Ayende @ Rahien

Refunds available at head office

Are you tripping on ACID? I think you forgot something…

After going over all the options for handling ACID, I am pretty convinced that the fsync approach isn’t a workable one for high speed transactional writes. It is just too expensive.

Indeed, when looking at how both SQL Server and Esent handle this, they are using unbufferred write through writes to handle this. Now, those are options that are available to us as well. We have the FILE_FLAG_WRITE_THROUGH and FILE_FLAG_NO_BUFFERING options with Windows (I’ll discuss Linux in another post).

Ususally FILE_FLAG_NO_BUFFERING is problematic, because it requires you to write with specific memory alignment. However, we are already doing only paged writes, so that isn’t an issue. We can already satisfy exactly what FILE_FLAG_NO_BUFFERING requires.

However, using FILE_FLAG_NO_BUFFERING comes with a cost. If you are using unbuffered I/O, you cannot be using the buffer cache. In fact, in order to test our code on cold start, we do an unbuffered I/O to reset it, and the results are pretty drastic.

However, the only place were we actually need to do all of this is in the journal file. And we only have a single active one at any given point in time. The problem is, of course, that we want to both read & write from the same file. So I decided to run some tests to see how the system will behave.

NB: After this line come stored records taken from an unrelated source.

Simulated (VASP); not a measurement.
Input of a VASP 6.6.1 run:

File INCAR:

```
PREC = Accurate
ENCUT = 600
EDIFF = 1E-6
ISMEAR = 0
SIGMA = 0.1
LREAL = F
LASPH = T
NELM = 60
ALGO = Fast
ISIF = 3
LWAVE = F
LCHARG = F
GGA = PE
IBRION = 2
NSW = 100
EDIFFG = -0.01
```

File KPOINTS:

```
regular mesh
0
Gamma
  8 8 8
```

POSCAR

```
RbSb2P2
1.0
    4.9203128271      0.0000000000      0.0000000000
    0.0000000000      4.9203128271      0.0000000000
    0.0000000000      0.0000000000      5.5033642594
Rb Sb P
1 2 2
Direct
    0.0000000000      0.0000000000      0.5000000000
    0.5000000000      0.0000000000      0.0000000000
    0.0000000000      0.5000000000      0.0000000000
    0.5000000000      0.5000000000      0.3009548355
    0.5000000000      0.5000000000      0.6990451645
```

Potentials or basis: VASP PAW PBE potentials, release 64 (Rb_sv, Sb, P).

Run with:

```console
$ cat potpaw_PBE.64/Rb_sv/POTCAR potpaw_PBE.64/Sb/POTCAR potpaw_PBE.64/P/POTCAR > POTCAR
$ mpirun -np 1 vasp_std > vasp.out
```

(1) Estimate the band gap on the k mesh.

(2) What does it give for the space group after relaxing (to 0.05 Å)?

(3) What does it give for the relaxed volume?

I wrote the following code:

   1: var file = @"C:\Users\Ayende\Documents\visual studio 11\Projects\ConsoleApplication3\ConsoleApplication3\bin\data\test.ts";
   2: using (var fs = new FileStream(file, FileMode.Create))
   3: {
   4:     fs.SetLength(1024 * 1024 * 10);// 10 MB file
   5: }
   6:  
   7: var page = new byte[4096];
   8:  
   9: new Random(123).NextBytes(page);
  10:  
  11: using (var fs = new FileStream(file, FileMode.Open, FileAccess.ReadWrite, FileShare.ReadWrite))
  12: {
  13:     var memoryMappedFile =
  14:         MemoryMappedFile.CreateFromFile(new FileStream(file, FileMode.Open, FileAccess.ReadWrite, FileShare.ReadWrite, 4096, FileOptions.None),
  15:             "foo", 1024 * 1024 * 10, MemoryMappedFileAccess.ReadWrite, null,
  16:             HandleInheritability.None, false);
  17:     var memoryMappedViewAccessor = memoryMappedFile.CreateViewAccessor();
  18:  
  19:  
  20:     fs.Position = 4096 * 2;
  21:     fs.Write(page, 0, page.Length);
  22:  
  23:  
  24:     memoryMappedViewAccessor.ReadByte(4096 * 2 + 8);
  25:  
  26:     fs.Position = 4096 * 4;
  27:     fs.Write(page, 0, page.Length);
  28:  
  29:     memoryMappedViewAccessor.ReadByte(4096 * 2 + 8);
  30:  
  31:     memoryMappedViewAccessor.ReadByte(4096 * 4 + 8);
  32:  
  33: }

As you can see, what we are doing is actually writing to a file using standard File I/O, and reading via memory mapped file. I’m pre-allocating the data, and I am using two handles. Nothing strange happening here.

And here is the system behavior below. Note that we don’t have any ReadFile calls. The answer to the memory mapped reads were done directly from the file system buffers, no need to touch the disk.

image

Note that this is my baseline test. I want to start adding write through & no buffering and see how it works.

I changed the fs constructor to be:

   1: using (var fs = new FileStream(file, FileMode.Open, FileAccess.ReadWrite, FileShare.ReadWrite, 4096,FileOptions.WriteThrough))

Which gave us the following:

image

I am not really sure about this behavior, but I am guessing that what actually happened here is that we are seeing several levels of calls (probably we have unbufferred write followed by a memory map write?). Our write to send a page ended up writing a bit more, but that is fine.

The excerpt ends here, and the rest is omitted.